Why Should We Know Our Farmers?
I participated in the USDA‘s live Facebook chat today with Deputy Secretary Kathleen Merrigan. I appreciated the gracious tone of the talk, as well as the willingness to answer a variety of questions, including questions (i.e., mine) that challenged the value of local food. However, I remain at odds with the federal government’s subsidies in the name of local food, and with the use of tax dollars to promote a locavore lifestyle.
Merrigan’s comments about locavores in the winter were very reasonable. She said that she wanted to make local food available more often, not necessarily for 12 months out of the year. She also declined to define “local,” and stated that it would be unwise to impose a definition on everyone. I’m glad that the USDA isn’t harboring dreams of a 100-mile food distance standard (yet). Then she talked about using some kind of greenhouse to extend the growing season — “greenhouse” wasn’t the word, but I didn’t catch the exact agricultural term — and about preserving produce.
As I said, the comments were reasonable — for individuals who voluntarily buy local food. For taxpayer-funded entities like public schools, the ideas are more problematic. Any effort to obtain or preserve local food past the regular harvest time entails a cost. If public schools spend extra money for local fruit in November when they could have flown in produce from a different climate instead, that’s money that could have been spent on teachers or textbooks, or never taken from taxpayers in the first place.
I asked Merrigan why she thinks it’s important for people to know their farmers, and she listed several reasons in response. She talked about the health value of fresh produce, and about the environmental impact. She also suggested that knowing their farmers inspires schoolchildren to do well in science class.

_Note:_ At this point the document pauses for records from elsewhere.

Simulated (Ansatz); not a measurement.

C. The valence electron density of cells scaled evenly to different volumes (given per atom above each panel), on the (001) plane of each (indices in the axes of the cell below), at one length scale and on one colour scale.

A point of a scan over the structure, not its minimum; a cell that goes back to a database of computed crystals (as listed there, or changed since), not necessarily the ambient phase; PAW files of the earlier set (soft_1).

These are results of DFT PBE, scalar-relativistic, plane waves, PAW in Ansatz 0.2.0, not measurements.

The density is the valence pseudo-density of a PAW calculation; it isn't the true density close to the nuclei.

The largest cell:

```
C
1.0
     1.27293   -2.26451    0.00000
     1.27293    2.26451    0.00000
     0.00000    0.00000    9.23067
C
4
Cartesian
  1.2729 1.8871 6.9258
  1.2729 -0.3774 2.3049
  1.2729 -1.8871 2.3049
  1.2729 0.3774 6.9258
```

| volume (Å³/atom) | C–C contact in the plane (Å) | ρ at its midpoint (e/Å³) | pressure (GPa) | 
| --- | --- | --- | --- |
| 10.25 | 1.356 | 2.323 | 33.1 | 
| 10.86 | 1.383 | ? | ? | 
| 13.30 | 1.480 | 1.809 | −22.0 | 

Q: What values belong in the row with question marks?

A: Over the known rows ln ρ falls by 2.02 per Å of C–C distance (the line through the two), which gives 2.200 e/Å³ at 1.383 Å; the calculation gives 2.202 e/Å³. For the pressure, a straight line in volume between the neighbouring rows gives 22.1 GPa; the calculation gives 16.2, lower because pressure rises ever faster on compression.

I’m unconvinced that knowing the person who grew your food makes a difference in the pursuit of those goals. For example, you can choose a salad over a hamburger without knowing who planted the vegetables. If you want to make healthy choices, you should learn more about the nutritional content of what you eat, not about the people who brought it to market.
Some people may want to know their farmers because they feel it enriches their lives or inspires them. I say, go for it — but the federal government doesn’t need to get involved.